How LTCG on a house sale is computed
For a residential property held for more than 24 months, the gain is long-term. The taxable gain is:
Net sale consideration − cost of acquisition − cost of improvement − exemptions
where net sale consideration = sale price − transfer expenses (brokerage / commission, legal & documentation charges, and any stamp duty borne by the seller).
12.5% without indexation vs 20% with indexation
Effective 23 July 2024, long-term property gains are taxed at a flat 12.5% without indexation. As a transitional relief, if the house was acquired before 23 July 2024 by a resident individual or HUF, you may instead compute the gain the old way — 20% with indexation using the Cost Inflation Index — and pay whichever tax is lower. This calculator shows both and uses the cheaper one. Property bought on or after 23 July 2024 has only the 12.5% option.
Section 54 & 54EC exemptions
- Section 54 — reinvest the capital gain in another residential house (buy within 2 years / construct within 3 years, or 1 year before the sale). The gain is exempt to the extent reinvested.
- Section 54EC — invest in NHAI / REC / PFC / IRFC bonds within 6 months of sale, capped at ₹50 lakh. Exempt to the extent invested.
FAQ
Which date decides indexation eligibility?
The date of purchase (acquisition). If it is before 23 July 2024 you get the 20%-with-indexation option in addition to the 12.5% flat rate. Indexation uses the Cost Inflation Index of the financial year of purchase and the year of sale.
Is surcharge included?
No. A 4% health-and-education cess is added. Surcharge depends on your total income and is capped at 15% for capital gains — add it separately if your income crosses the surcharge thresholds.

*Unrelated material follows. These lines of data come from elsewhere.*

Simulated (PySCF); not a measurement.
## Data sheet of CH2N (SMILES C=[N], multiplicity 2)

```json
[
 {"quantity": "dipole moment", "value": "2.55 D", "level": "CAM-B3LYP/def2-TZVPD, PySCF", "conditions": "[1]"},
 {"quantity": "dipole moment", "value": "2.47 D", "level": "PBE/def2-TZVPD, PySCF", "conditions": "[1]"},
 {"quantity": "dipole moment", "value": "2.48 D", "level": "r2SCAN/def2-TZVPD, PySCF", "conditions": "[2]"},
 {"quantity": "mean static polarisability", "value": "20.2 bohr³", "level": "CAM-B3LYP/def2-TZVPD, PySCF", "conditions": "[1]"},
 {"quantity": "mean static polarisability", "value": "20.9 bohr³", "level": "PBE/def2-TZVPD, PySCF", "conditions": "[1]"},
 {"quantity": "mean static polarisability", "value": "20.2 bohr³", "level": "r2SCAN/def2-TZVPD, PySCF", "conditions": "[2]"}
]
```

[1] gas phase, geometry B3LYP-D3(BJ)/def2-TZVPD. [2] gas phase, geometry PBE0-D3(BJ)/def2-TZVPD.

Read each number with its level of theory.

What if I held the house 24 months or less?
It is a short-term capital gain, taxed at your income-tax slab rate (not the LTCG rates here). The calculator will flag this.
What about property bought before 2001?
Use the fair market value as on 1 April 2001 as the cost of acquisition, and set the purchase date to FY 2001-02. Indexation then runs from the 2001-02 base index of 100.